Announced in January 2011, the Panasonic Lumix FX77, or FX78 as it’s known in North America, is a 12.1 Megapixel compact with a 5x stabilised zoom and a 3.5in touch-screen display. The FX77 / FX78 is slimmer and lighter than previous FX series models and has a newly designed CCD sensor with faster AF operation.
The FX77 / FX78 has all of the automated features that have become standard on Panasonic compacts as well as those from other manufacturers – face detect AF, scene recognition and a range of scene modes. It adds a new 3D still image mode and makes full use of the screen with touch-focus and touch shooting features.
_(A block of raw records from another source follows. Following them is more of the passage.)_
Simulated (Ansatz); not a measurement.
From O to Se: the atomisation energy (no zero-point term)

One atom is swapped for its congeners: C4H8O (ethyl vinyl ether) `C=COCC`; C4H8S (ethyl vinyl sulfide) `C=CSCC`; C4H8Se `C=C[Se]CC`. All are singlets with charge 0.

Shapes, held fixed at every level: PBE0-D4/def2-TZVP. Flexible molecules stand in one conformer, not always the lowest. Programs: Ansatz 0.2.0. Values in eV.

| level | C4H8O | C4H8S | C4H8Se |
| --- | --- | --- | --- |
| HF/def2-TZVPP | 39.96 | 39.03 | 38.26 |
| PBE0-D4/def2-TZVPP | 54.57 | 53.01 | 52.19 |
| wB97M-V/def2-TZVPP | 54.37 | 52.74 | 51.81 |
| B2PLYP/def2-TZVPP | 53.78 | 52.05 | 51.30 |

There are no manual exposure modes, though Normal Picture mode (or Program auto as it’s called on other compacts) provides exposure compensation and lets you set the ISO sensitivity, white balance, and a few other options. The FX77 / FX78 can shoot full HD 1080i video encoded, as you’d expect, in AVCHD format. We’ve compared it with two similarly priced models from Canon and Sony, The IXUS 310 HS and Lumix FX77 / FX78, with a similar range of features, but some stand-out differences too, at an equivalent price.
Panasonic Lumix FX77 / FX78 Design and controls
Size-wise the Lumix FX77 / FX78 is a close match for the Sony Cyber-shot TX10; it’s a little bigger and marginally heavier, but the difference is barely noticeable. It’s available in black, gold and white with a silver metal trim strip running along the top and down both sides. With the lens retracted it’s an easy fit in a shirt or trouser pocket and though not wildly exciting or stylish, it nonetheless has an attractive and functional appearance.
The silver strip on the top is home to the on/off switch, a dedicated movie record button, an oval-shaped shutter release and on the right corner a zoom rocker. There’s also a small speaker and mono mic mounted here just above the lens.
Round the back it’s edge-to-edge screen, 3.5 inches diagonally – bigger than on either the Canon IXUS 310 HS / ELPH 500 HS or the Cyber-shot TX10, but with fewer – 230k – pixels. The large size and 16:9 aspect ratio make this a great screen for shooting movies, but in stills shooting modes vertical black bars appear down either side, so you actually rarely get to use the entire screen other than when shooting or playing back movies. You also can’t frame up your shot when shooting video unless you activate an overlay which displays the movie area. To be fair this is a problem all 16:9 cameras have to deal with and the IXIS 310 HS / ELPH 500 HS and Cyber-shot TX10 have their own way of dealing with it.
The Lumix FX77 / FX78 screen is responsive to touch and you rarely have to press touch icons more than once, though I did continually find myself accidentally activating things while just walking along with the camera switched on. It’s a bright contrasty screen and looks good straight on, but has a fairly narrow viewing angle and the Power LCD and High Angle viewing modes aren’t as effective on the Lumix FX77 / FX78 as on previous Panasonic compacts.
The built-in flash has a maximum range of 5.9 Metres at the wide angle lens setting and swiftly recharges in a couple of seconds. It be forced on or off, used in Slow sync mode to provide fill in light or in Auto mode where it fires as needed. Like the Cyber-shot TX10, the Lumix FX77 / FX78 has a mini HDMI port as well as an A/V / USB port. The combined battery/card compartment in the base takes SD (HC XC) cards and the Lithium Ion battery provides enough power for 200 shots using the CIPA (Camera imaging Products Association) standard.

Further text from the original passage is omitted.